Louise - I'm sure you mean well, but how deeply have you looked for a Conservative europhile wing?

Apart from the well-known MEP collaborators, the federalist European People's Party have in their ranks Conservative councillors (COR-EPP group), and Conservative Future (EPP EDS group). Only last weekend, Conservative parliamentarians hopped off to Cadenabbia in Italy, for a love-in with Angela Merkel's CDU 'conservatives' at Adenauer's retreat.

Problem also is that if we break any EU commitments, we can be fined unlimited sums by its supreme court. Our courts are legally bound to support the rulings of Europe's courts that, under the terms of membership, the transfer of powers is permanent.

There is no way that 'powers can flow both ways' under the 1964 European Court judgement.

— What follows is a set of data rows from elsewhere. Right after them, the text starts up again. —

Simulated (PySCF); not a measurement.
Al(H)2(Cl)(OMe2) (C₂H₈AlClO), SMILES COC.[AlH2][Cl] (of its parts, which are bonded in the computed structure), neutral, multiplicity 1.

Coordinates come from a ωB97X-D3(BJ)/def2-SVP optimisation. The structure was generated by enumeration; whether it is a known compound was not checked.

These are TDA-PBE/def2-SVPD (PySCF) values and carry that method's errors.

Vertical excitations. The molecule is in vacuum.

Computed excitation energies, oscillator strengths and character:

David Cameron might jog his memory back to 2005 when he said that national sovereignty is important. The stark choice is either 'In Europe, and ruled by it' or to have a new relationship with Europe under which a Conservative government is truly in power. Which would you choose?

Henry Mayhew - Ukipper

I am beginning to feel quite sorry for Louise, who is in a difficult position. She is advancing a strongly Eurosceptic position and deserves to be supported for that. It is easy for us rejectionists to claim that we are 100% right. General experience of life and history would suggest that we are unlikely to be correct.

It will be interesting to watch the development of Conservative Party policy over the next few years. I am glad that Louise will be influencing it.